Synchronization of disk and memory cache contents can also be performed in one go by passing "both" in the @syncache! macro call:

julia> dc = @cache foo5;

julia> for i in 1:3 dc(i); end              # populate the memory cache with 3 entries

julia> @syncache! dc "memory"               # write to disk the 3 entries
foo5 (cache with 3 entries, 3 in memory 3 on disk)

julia> @empty! dc                           # delete the in-memory cache
foo5 (cache with 3 entries, 0 in memory 3 on disk)

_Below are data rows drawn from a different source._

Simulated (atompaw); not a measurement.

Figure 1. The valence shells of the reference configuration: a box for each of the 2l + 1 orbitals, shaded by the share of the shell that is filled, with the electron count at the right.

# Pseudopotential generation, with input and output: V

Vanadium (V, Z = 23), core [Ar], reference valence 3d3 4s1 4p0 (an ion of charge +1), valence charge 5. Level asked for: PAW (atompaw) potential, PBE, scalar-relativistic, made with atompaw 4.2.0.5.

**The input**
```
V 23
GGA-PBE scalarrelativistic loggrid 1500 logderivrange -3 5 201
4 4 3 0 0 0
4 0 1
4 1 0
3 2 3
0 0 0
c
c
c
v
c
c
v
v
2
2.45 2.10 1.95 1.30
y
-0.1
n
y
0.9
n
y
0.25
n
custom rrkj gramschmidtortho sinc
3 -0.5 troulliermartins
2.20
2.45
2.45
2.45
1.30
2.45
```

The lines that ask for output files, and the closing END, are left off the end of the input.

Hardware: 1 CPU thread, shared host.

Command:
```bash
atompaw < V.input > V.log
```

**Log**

julia> for i in 1:5 dc(-i); end             # populate the in-memory cache with 5 new entries

julia> @syncache! dc "both"                 # sync both memory and disk
foo5 (cache with 8 entries, 8 in memory 8 on disk)

julia> dc.cache
Dict{UInt64,Any} with 8 entries:
  0xcfd1bb447236eae7 => 4
  0x5717fd56af052f04 => 0
  0x54ccc0bf21828ced => -3
  0xc49d73501c07ec93 => -4
  0x1ac8353e20a225f8 => -1
  0x36317c6768130f8c => 3
  0xc159d77b031aa8af => 2
  0xa0c5b6bee44db0f8 => -2

Maximum sizes

Cache objects support maximum sizes in terms of either number of entries (i.e. function outputs) or the maximum memory size allowed:

julia> foo6(x) = x
foo6 (generic function with 1 method)

julia> dc = @cache foo6 "somefile.bin" 3     # 3 objects max; use Int for objects
foo6 (cache with 0 entries, 0 in memory 0 on disk)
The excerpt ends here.